Public sector borrowing on course to overshoot OBR projections by £11bn

ONS reports a stronger January than last year, but the trend remains poor.

The ONS has released the public sector finances for January 2013, showing that the government ran a surplus of £11.4bn in the month, £5bn higher than in January 2012.

But as Nida Ali, economic advisor to the Ernst & Young ITEM Club, comments, the good news is largely a mirage:

Today’s figures demonstrate the problems caused by all of the statistical fudges of the past couple of years – the various transfers from the Bank of England, Northern Rock and Bradford & Bingley make it virtually impossible to decipher the underlying trend.

Although January’s headline number looks encouraging, it appears that the state of the public finances is worse than the government and the OBR had hoped for. Stripping out the one-off factors, net borrowing in the financial year-to-date is £7.5bn higher than last year. With just two months of data pending and last year’s deficit having been revised down, there is virtually no chance of borrowing being lower on a like-for-like basis in 2012/13 than in 2011/12.

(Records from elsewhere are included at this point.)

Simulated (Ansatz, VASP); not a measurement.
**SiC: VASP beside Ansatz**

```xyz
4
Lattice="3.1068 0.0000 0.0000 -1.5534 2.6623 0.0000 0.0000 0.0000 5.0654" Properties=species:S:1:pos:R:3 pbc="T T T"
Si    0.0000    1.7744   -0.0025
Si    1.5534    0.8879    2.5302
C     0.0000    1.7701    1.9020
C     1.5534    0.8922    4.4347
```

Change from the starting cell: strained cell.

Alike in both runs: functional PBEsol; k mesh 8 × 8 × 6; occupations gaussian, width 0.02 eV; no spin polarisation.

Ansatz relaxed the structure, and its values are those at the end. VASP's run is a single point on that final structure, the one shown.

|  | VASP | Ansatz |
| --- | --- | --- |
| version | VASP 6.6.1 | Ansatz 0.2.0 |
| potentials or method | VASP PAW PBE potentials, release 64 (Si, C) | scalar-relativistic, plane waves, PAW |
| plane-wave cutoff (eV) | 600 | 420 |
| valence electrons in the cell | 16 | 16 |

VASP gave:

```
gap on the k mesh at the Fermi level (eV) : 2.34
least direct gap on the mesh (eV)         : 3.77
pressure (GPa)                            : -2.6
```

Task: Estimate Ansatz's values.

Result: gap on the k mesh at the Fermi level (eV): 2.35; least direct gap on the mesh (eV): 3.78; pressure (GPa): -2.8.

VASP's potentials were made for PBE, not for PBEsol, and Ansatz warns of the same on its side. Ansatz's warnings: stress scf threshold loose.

Furthermore, the ONS has put a ceiling of £9.1bn on the amount of cash that can be transferred from the Central Bank to the government in 2012/13. Given that this also includes the payment from the Special Liquidity Scheme, it means that the reduction in borrowing caused by the transfers from the Bank of England’s Asset Purchase Facility will be £5bn less than the OBR had forecast.

However, even accounting for this setback and the lower than expected 4G proceeds, the government was still on course to miss the OBR’s 2012/13 borrowing forecast by a distance. Assuming that borrowing in the final two months of the financial year is the same as it was last year, the government is on course to overshoot the OBR’s 2012/13 forecast of £80.5bn by almost £11bn.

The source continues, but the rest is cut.